Wednesday, January 17, 2018

Food, It Starts With It.

So..... I'm x number of days into a Whole30.  I can't remember and I'm not going to count.  I sat down last weekend and made a meal plan for the week.  It took me two hours, no joke.  Then I went shopping with my Little3 and spent $400 and didn't even get everything I wanted.  One would think a recipe called Sunday Gravy that had ten servings would be on the affordable side.  Uhhh...$50 for just the meat? NO THANKS! I'll buy steak instead.

Also, Mark got me a new phone: an iPhone 6s Plus.  We were testing the image quality

In my never-ending quest to streamline everything in my house and tame my wild children, I came up with a brilliant idea.  As I was driving home from my Costco run, I pondered why the schools spend 13 years, not counting college, teaching kids math and only a half of a semester teaching them cooking and other homemaking skills.  This should be inverted.  People actually need to eat and tidy every single day.  Complicated math is rarely used.  Yet the the determining factor on whether or not they have a successful future depends on their ability to do higher order math.  You can't get into college unless you spend four years in high school taking Algebra, Geometry, Trigonometry, and Calculus. And you aren't going to be successful if you don't go to college.

Lula prepares to sleep at the counter because she won't finish her dinner.
Now I use math all the time.  I don't think people shouldn't take math; that's stupid.  But there sure are a lot of dumb people online that have no idea how to think for themselves in the kitchen.  So kitchen skills are becoming a bigger part of our day.  My kids are going to know how to feed themselves and not live off Pop Tarts and cereal.
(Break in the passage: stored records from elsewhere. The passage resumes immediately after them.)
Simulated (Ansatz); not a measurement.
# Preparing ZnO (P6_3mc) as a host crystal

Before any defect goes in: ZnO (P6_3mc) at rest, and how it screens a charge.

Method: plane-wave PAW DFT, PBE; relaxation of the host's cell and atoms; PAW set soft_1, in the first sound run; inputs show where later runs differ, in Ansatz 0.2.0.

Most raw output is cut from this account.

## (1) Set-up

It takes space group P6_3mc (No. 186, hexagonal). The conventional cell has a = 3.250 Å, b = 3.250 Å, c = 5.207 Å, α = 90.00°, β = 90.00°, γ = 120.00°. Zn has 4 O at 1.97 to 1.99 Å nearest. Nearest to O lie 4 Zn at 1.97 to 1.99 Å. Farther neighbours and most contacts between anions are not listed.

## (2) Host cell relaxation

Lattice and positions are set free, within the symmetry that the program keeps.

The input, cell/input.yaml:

Super Soup! Ten minutes in the InstaPot!


Fiona and Daniel, being the middles kids, often fall through the homeschool cracks.  Daniel is wicked fast and is often done with his schoolwork before anyone else is up.  He then spends the rest of the day getting in trouble.  Fiona is slow, but is neat and has a great talent for pleasing the eye.  The two of them work pretty well together if they have a task in front of them.  And they both love to play restaurant.


This week I'm experimenting with letting them be in charge of preparing snacks according to my meal plan and helping with dinner prep.  It frees me up to do other things and it keeps them busy.  They are building amazing kitchen skills (I can't believe I let Daniel use a sharp knife to slice cucumbers) and the kitchen is staying cleaner because I don't have a bunch of free range kids helping themselves to toast all morning while I'm busy doing something else.  And everyone is eating healthier too.  We had veggies instead of endless toast this morning.  Fiona's sense of "The eyes eat first" makes sorting the food into serving size containers a great way to work on her multiplication and division.  Daniel just benefits all the way around. I can't wait to see if this is something we can keep doing!